While both modern and ancient societies have held decidedly secular views of time and being on time, Swiss scholar Max Engammare focuses upon a radical episode in our world history, where religious fervor and revolutionary new interpretations of the scriptures led to an altogether new conception of time, contributing to the invention of punctuality as an ethical virtue.
In his fascinating and thorough study, Engammare recounts that in the 16th century, reformed Protestants, particularly those of Geneva, but equally those from Huguenot France, London and Berne took and adopted for the first time as an integral part of their attitudes and beliefs an original conception of time, applying this very particular ethic to the unfolding of their days.

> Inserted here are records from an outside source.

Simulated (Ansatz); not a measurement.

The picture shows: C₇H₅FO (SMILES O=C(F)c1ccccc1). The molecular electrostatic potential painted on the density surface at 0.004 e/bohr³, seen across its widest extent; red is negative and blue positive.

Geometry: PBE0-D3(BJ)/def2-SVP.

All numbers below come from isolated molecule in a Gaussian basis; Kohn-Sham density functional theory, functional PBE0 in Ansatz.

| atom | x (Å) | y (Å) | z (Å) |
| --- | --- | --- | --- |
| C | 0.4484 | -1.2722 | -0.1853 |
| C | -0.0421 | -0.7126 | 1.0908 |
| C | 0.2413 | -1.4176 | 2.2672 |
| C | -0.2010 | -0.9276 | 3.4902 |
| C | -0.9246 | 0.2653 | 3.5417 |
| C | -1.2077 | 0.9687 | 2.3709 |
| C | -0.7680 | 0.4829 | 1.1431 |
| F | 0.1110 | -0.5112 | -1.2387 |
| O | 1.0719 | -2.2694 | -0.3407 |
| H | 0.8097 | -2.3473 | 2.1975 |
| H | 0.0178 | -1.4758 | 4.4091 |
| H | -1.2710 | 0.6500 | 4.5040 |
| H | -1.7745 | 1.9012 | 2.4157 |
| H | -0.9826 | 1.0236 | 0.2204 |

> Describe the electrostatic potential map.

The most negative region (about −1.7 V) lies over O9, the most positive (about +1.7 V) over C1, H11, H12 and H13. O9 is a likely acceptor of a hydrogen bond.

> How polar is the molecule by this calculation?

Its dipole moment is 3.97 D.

Constraints of a spiritual order strictly determined their relationship with time, which was first and foremost conceived of as a relationship to God. They believed that God kept watch over his followers, and at the end of time that each would render an account of their every minute, as John Calvin preached continuously in his “fire and brimstone” sermons. Punctuality, Engammare writes, did not issue forth, as some believe, from technical innovations; rather, it was first and foremost a spiritual, social and disciplinary virtue, to which John Calvin, Heinrich Bullinger, Isaac Casaubon and Mathurin Cordier ascribed. It was in Geneva, Frenchman John Calvin’s adopted city, that community structures of incitement and control were first instituted; that a new calendar was developed; that a new economy of time and its division was created; and that applications of punctuality were conceived to which the Protestants, and in particular those of Calvinist faith, are still today indebted.